It is smoky and thick and smells like burning plastic outside.

Yonder Cooper’s has a tail feather coming in in the center. Like its daddy, when I needed it, there it was and it let me enjoy its presence for several minutes. It is new at that, though, and I am mindful of its skitteriness. Then it lifted to the fence and stayed a bit longer but flinched that the camera had come out while its back was turned.

The second photo was taken trying to capture it taking off. Crouch, wings out, leap! Faster than a speeding iPhone 4S!

Re the Crohn’s, today was definitely going in the right direction. Grateful for that and hoping hard.

The candy-cane-plied red and faintest beige yarn came out looking more brown the further you get from it (and when it’s wet. Which it is here.)

And… The smoke alarm just went off. Oh fun. That doesn’t mean the air is that bad…?

Six smoke alarms and a bit of teamwork later, we have new batteries and we have peace and quiet and we have a definite appreciation for how good we have it that they were not actually telling us to grab whatever we could and run.

 



What happened in Vegas stays in all of us
Monday October 02nd 2017, 10:41 pm
Filed under: History,Life,Politics

I know someone who loves someone who lost someone and I bet just about everybody else can say the same.

Clean, straighten, organize, laundry, clean sheets… When you can’t do anything you have to do something. One man. Nine rounds a second. Ten minutes.

Stanford Blood Center canceled a staff meeting and kept their doors open longer. Las Vegas didn’t need it from them yet but with over 500 people wounded it’s way too soon to tell. My thanks to all who have been the heroes–and Jimmy Kimmel is one.

I met one once…



Just about grown into it
Saturday September 09th 2017, 8:36 pm
Filed under: Family,History,Knit,Life

Start the day with pictures like this and then a FaceTime chat with a little one who wonders what you’re doing being a flat person interacting with him from a screen and everything else just goes right. (Hat done in 2×2 ribbing for stretch, Malabrigo Rios yarn.)

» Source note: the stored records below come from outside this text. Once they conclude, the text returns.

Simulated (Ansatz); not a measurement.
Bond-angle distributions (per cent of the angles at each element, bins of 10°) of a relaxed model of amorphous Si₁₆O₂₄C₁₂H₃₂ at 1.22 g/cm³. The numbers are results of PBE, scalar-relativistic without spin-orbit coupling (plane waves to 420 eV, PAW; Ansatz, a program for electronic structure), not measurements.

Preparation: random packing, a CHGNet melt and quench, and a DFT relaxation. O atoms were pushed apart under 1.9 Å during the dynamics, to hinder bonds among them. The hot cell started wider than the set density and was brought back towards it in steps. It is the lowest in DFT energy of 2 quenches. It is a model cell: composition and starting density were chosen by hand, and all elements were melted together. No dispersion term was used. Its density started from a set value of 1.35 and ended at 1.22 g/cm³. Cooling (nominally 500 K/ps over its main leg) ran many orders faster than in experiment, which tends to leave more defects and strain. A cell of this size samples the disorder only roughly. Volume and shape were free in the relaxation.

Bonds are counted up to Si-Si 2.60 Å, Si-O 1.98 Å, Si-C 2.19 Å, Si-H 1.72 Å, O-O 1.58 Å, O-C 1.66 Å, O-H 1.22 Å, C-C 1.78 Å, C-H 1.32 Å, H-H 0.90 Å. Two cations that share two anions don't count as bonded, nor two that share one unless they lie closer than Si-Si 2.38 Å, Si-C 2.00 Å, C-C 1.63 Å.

An article on American-made superwash wool: it’s a new thing as of the last half dozen years, and all because the military needed a good, fire-retardant material. An interesting read.



Houston
Wednesday August 30th 2017, 10:47 pm
Filed under: Family,History,Life

My older son was a Mormon missionary in southern Florida, Haitian Creole-speaking, the year that area got hit with hurricane after hurricane after hurricane, and the Church told the missionaries, the Red Cross needs you more than we do–go volunteer. They did. Alright then, boys, 1500 Salisbury steaks for the grill, have a spatula.

Copied and pasted from my sister-in-law on Facebook, please share with anyone you know affected by Hurricane Harvey so that we can expand the reach of this:

Houston Friends,
Here are hotline numbers to submit work orders for help from Mormon Helping Hands. FREE assistance regardless of religious affiliation.
FRIENDS, please pass this to anyone in Houston area or any that was affected. The Church of Jesus Christ of Latter-Day Saints along with numerous others, currently have a hotline available to submit work orders for specific need requests related to the damages and for cleanup efforts. There is no charge for these services. They are mobilizing thousands to come and help muck out homes, cleaning etc. This has been done in many cities throughout the world. Last year 5000 were mobilized to Louisiana. It may take a week or two, but bishops in the area have already submitted an estimation of homes damaged and preparation is underway.
By calling the hotline number, a volunteer will take down the information you need and create a work order and then attempt to send a volunteer crew out to help. This includes removing carpet, cutting down tree limbs, etc.
Obviously there’s still difficulty getting crews into the neighborhoods but this will allow us to start the rebuilding process, and they will come as they are able. The volunteer groups will come from LDS Mormon Helping Hands, Catholic Charities, Etc.
Hotline numbers:
800-451-1954
844-965-1386



What William Mahone did
Wednesday August 23rd 2017, 10:58 pm
Filed under: History

Courtesy of my cousin, here’s a link to a story I’d never heard of. A man whose name and face will not be found among all those Confederate statues all over the South, even though he had been a Major General fighting for the Confederacy and Lee had considered him one of the best.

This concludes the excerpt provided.